FairChurn

Our goal is to predict bank customer churn while mitigating bias on age, since a client's age shouldn't be a direct indicator on why they may or may not leave. We consider a baseline neural network and a debiased neural network and compare results.

The deep learning implementation is done completely in PyTorch. The Conda environment used can be found in the environment.yml file.

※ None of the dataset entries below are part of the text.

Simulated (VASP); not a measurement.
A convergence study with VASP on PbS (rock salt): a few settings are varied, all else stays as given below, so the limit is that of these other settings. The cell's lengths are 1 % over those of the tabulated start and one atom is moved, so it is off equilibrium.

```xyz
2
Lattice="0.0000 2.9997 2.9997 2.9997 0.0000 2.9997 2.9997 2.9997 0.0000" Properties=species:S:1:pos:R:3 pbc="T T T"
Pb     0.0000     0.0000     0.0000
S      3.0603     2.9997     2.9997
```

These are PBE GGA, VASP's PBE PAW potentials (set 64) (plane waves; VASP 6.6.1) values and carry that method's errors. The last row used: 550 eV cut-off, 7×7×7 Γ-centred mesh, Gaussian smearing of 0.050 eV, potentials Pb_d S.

Dataset Summary Statistics

Variable	Mean	Median	Mode	Std Dev	Min	Max	Range	MLE
CreditScore	650.53	652.00	850.00	96.65	350	850	500	850
Age	38.92	37	37	10.49	18	92	74	92
Tenure	5.01	5	2	2.89	0	10	10	10
Balance	76,485.89	97,198.54	0	62,397.41	0	250,898.09	250,898.09	250,898.09
EstimatedSalary	100,090.24	100,193.915	24,924.92	57,510.49	11.58	199,992.48	199,980.90	199,992.48

Classes

We create three classes: ChurnDataset, BaselineNN, and FairAdversary. All three can be found in their own Python files under the src folder.

ChurnDataset

This class inherits from the torch.utils.data.Dataset class to be used in PyTorch DataLoaders. Here, we perform all relevant preprocessing for the given dataset in data/churn.csv. This includes dropping unusable columns like Surname and Row Number, redefining gender as a binary integer column, creating one-hot columns for the categorical Geography column, and log-transforming imbalanced numerical columns (Balance and EstimatedSalary). Finally, we store the following variables which are given in every batch of training:

x: The features from the dataset, scaled to mean 0 and standard deviation 1.
y: The labels (binary, 0 for staying and 1 for exiting)
sens: The sensitive attribute (binary flag, 0 for age below median and 1 for above)

BaselineNN

The baseline neural network is flexibly created based on the number of hidden layers desired, but generally, the layout is a linear layer followed by a ReLU activation. The final layer is a linear layer that results in the output logits. We don't include an activation function here (e.g. sigmoid) because our loss function, torch.nn.BCEWithLogitsLoss includes the sigmoid transformation already.

FairChurn

The process of debiasing involves a zero-sum game between the classifier and an adversarial discriminator trying to determine the sensitive attribute given the predicted label from the classifier. As such, we define an adversarial classifier that takes in a certain number of inputs, includes two hidden layers followed by ReLU activation, and then has an output layer with one node (for the sensitive attribute).

Training and Testing

To run the models, the baseline model and FairChurn model use run_baseline.py and run_fairchurn.py, respectively. We describe the process of training and testing below, for both.

The Baseline

To train, we create the ChurnDataset, split into a 50-50 train-test split, and set those into DataLoaders. Importantly, we add a WeightedRandomSampler to the train DataLoader so each batch has an equal number of positive and negative examples, since the dataset is imbalanced (about 80% of observations are customers staying).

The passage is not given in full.